Pros: Comes off the snap with surprising burst for his size, and accelerates smoothly up to full speed. Does a great job of using head and foot fakes to dislodge coverage off the line. High-points the ball as well as anyone in this draft class, and as well as half the tight ends currently in the NFL -- can make life very difficult for defenders who try to jump with him. Plays boundaries well -- uses the sideline as an advantage. Has a good sense of route concepts from in-line or H-back. Dynamic receiver after the catch; Eifert will bull through arm and ankle tackles and is always looking to get upfield. Very agile for his size in space and will get open in little zones. Unfinished as a blocker, but will go out of his way to seal the edge or get upfield to deal with a defender. Knows how to ride the stem and will work to stay open when his quarterback is in trouble.

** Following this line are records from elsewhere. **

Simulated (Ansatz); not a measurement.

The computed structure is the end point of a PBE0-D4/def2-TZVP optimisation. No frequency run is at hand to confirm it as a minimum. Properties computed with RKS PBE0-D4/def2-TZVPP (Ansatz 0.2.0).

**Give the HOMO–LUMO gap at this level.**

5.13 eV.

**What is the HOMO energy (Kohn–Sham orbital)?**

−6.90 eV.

Cons: Good effort blocker, but struggles at times with angles and placement and will lose blocks at times as a result. Does not possess top-end speed and takes a while to build up to full velocity. Tops out quickly on more vertical routes. Teams looking to use him as more of an inline blocker may want him to bulk up a bit from his current lankier frame.
What he brings to the team: Another great weapon for quarterback Andy Dalton. With all the talk about old-school and new-school tight ends, Eifert is the most appealing mixture of receiving and blocking potential in this draft class, and one of the best in the recent draft classes. He brings a full skill set to the table, and as long as you're not looking for the next Jimmy Graham to explode up the seam for 25 yards per play, he's as good as you're going to get at the position coming out of college. He'll come into the NFL as a relatively fully-formed player, but this is no low-ceiling guy -- this is the kind of player around whom a team can build a passing offense. Look no further than the BCS Championship game, when Alabama put cornerback Dee Milliner on Eifert, to see what the best defenses think of Eifert's potential.
Was it the right pick? Yes. There's still a huge need at safety, but pairing Eifert with A.J. Green makes every defensive coordinator in the AFC North pretty nervous.